35.2 Variational Autoencoders (VAE): Latent Space and ELBO

Right, so you’ve heard of autoencoders, the charmingly simple neural networks that learn to copy their input to their output, squeezing it through a “bottleneck” layer in the middle. Cute, but ultimately useless for generation. You ask one to generate a new face, and it just gives you a blurry, averaged mess of the data it trained on—the “blob of all faces.” Not exactly what we’re after.

The Variational Autoencoder (VAE) is the clever fix to this. It doesn’t just learn a compressed representation (a code); it learns a probability distribution for that code. Instead of outputting a single vector for an input image, it outputs two vectors: one for the mean (mu) and one for the standard deviation (sigma) of a Gaussian distribution. We then sample from this distribution to get our actual latent code z. This stochasticity is the magic sauce. It forces the entire latent space to be continuous and meaningful. Every point in that space is now a valid, sampled point from a Gaussian, so if you wander around that space and decode a point, you should get a coherent output. No more blobs.

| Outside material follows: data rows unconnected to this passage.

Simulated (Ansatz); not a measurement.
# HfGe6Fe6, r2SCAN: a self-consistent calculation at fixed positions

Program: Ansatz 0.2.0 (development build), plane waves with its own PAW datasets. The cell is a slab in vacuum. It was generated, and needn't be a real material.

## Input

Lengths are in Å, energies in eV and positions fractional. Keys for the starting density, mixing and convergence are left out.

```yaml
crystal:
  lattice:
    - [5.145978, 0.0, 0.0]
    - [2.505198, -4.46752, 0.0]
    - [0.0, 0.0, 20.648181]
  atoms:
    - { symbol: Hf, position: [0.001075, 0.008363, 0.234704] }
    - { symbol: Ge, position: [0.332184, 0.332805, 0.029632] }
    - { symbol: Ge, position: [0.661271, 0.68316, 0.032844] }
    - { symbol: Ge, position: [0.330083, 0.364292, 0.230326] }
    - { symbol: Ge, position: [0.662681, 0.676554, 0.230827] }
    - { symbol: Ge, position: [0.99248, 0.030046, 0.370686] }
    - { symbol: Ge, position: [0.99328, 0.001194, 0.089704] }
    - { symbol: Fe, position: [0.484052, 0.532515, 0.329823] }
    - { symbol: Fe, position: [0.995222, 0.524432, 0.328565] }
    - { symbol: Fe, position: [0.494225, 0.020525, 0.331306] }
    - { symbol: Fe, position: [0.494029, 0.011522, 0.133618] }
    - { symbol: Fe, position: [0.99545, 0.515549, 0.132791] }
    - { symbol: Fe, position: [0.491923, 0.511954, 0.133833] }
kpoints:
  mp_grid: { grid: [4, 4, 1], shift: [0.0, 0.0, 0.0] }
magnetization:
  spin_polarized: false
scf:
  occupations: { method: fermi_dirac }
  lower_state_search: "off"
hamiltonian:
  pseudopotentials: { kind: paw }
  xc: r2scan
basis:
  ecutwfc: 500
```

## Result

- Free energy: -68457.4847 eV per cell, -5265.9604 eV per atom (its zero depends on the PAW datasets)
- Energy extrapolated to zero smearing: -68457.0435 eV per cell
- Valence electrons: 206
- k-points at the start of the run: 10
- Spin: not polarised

The Heart of the Matter: The ELBO

This whole “let’s learn a distribution” thing introduces a massive problem: how do you backpropagate through a random sampling operation? You can’t take the derivative of a random number. The answer is the reparameterization trick, and it’s so brilliant it deserves a slow clap.

Instead of sampling z directly from N(μ, σ²), we shift the randomness to a separate, fixed input. We sample a random variable ε from a standard normal distribution N(0, 1) and compute:

z = mu + sigma * epsilon

Now, the path from our parameters (mu, sigma) to the output z is completely deterministic! The stochasticity comes from the input ε, which we can handle. This makes backpropagation possible. The network learns to adjust mu and sigma to make this equation work for the data it sees.

But why would it learn to do anything useful? This is where the Evidence Lower BOund (ELBO) comes in. The ELBO is the objective function we maximize, and it’s a work of art. It has two terms that are constantly at war with each other:

Reconstruction Loss: This is the familiar “how badly did we mess up the copy?” part, typically the Mean Squared Error or Binary Cross-Entropy between the input and the output. Maximizing the ELBO means minimizing this error. It wants the decoder to get really good at reconstructing the input from the sampled z.
KL Divergence Loss: This is the regularizer. It measures how much the learned distribution (defined by mu and sigma) diverges from our prior—which we conveniently set as the standard normal distribution N(0, 1). It pushes the learned distributions for all our data points towards the center of the latent space, preventing them from scattering wildly and ensuring the space remains continuous and navigable.

The ELBO is therefore a trade-off: “Be good at reconstructing your input, but don’t cheat by making your latent distributions too specialized and far from the standard normal.” This tug-of-war is what creates a well-structured latent space.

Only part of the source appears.